64-Bits Of Sadness. Commodore Founder Jack Tramiel Dies At 83

Jack Tramiel is a huge name in the computing industry and rightfully so a the founder of Commodore International, maker of the iconic Commodore 64 home computer system. Jack Tramiel died on Sunday at age 83, a death that was confirmed by his son Leonard Tramiel on Monday.

Tramiel brought the first Commodore 64 to market in 1984 and the device went on to become one of the most popular computer models of all time, selling more than 17 million units from 1982 through 1994.

Born to a Jewish family in 1928 Tramiel survived the Auschwitz concentration camp and emigrated to the U.S. in 1947 and after that harrowing moment he would go on to claim he could survive anything, which apparently included his own brutal business sector.

Commodore International started from humble typerwriter roots after Tramiel joined the U.S. Army in 1948 and was assigned as a typewriter repairman in the divisions New York offices. Moving to Toronto in 1955 Jack Tramiel founded Commodore Business Machines after learning that Canadian law would allow him to legally import Italian typewriter. As the company grew it would begin manufacturing its own devices before moving to Silicon Valley and beginning its electronics run in the 1960s. Commodore eventually moved from electronic calculators to home computer after Texas Instruments began to sell calculators at lower price points.

Tramiel was forced out of the calculator market by Texas Instruments because the company provided his own products with chipsets and the cost of those chipsets caused Commodore product prices to soar. Not wanting to fall prey to a provider again Tramiel purchased MOS Technology, a chip manufacturer, a buy that eventually produced PET, Personal Electronic Transactor. In fiscal 1983 PET earned Commodore $700 million in sales with $88 million in profits.
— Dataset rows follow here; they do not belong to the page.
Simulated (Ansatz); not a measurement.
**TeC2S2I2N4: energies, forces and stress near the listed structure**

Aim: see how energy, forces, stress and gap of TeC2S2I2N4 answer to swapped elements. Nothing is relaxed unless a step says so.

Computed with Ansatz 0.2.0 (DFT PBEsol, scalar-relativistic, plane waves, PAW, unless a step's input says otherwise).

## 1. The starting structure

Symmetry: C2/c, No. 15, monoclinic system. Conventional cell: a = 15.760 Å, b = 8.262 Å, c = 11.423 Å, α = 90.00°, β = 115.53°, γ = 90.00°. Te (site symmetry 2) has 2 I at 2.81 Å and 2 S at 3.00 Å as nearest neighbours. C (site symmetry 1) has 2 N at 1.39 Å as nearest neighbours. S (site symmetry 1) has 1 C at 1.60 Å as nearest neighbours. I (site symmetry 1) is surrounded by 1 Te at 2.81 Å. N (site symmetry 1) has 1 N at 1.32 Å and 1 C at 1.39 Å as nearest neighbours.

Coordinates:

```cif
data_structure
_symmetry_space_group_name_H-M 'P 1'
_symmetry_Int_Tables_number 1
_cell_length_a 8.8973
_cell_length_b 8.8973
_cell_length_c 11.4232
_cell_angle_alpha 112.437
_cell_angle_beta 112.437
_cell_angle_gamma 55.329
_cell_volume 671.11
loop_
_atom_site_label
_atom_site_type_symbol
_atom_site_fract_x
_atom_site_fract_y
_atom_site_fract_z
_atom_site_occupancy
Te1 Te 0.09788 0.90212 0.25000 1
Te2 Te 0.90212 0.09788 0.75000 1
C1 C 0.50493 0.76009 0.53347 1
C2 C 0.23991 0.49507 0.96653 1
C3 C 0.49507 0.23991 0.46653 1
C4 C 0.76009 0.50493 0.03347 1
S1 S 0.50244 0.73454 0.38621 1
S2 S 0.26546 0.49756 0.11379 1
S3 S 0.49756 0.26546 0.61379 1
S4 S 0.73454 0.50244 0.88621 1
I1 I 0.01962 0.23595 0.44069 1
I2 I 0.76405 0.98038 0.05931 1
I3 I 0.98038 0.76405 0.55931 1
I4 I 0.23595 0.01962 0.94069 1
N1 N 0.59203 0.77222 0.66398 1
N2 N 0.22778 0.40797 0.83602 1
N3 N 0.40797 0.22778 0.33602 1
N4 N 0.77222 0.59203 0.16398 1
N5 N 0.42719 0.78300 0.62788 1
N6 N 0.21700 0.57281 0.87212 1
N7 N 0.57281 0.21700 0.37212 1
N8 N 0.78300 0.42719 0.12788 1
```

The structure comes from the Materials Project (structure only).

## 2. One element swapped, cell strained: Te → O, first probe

While Commodore’s profits in 1984 approached $1 billion the company’s board decided to fire Tramiel over disagreements with the company’s direction.

Following his ouster Tramiel would purchase Atari Corp from Time Warner that same year, a company that had hard times remaining in the black and was eventually sold to disk-drive manufacturer JTS.

When all is said and done Jack Tramiel is still one of the most influential men in the home computing industry, no doubt about it.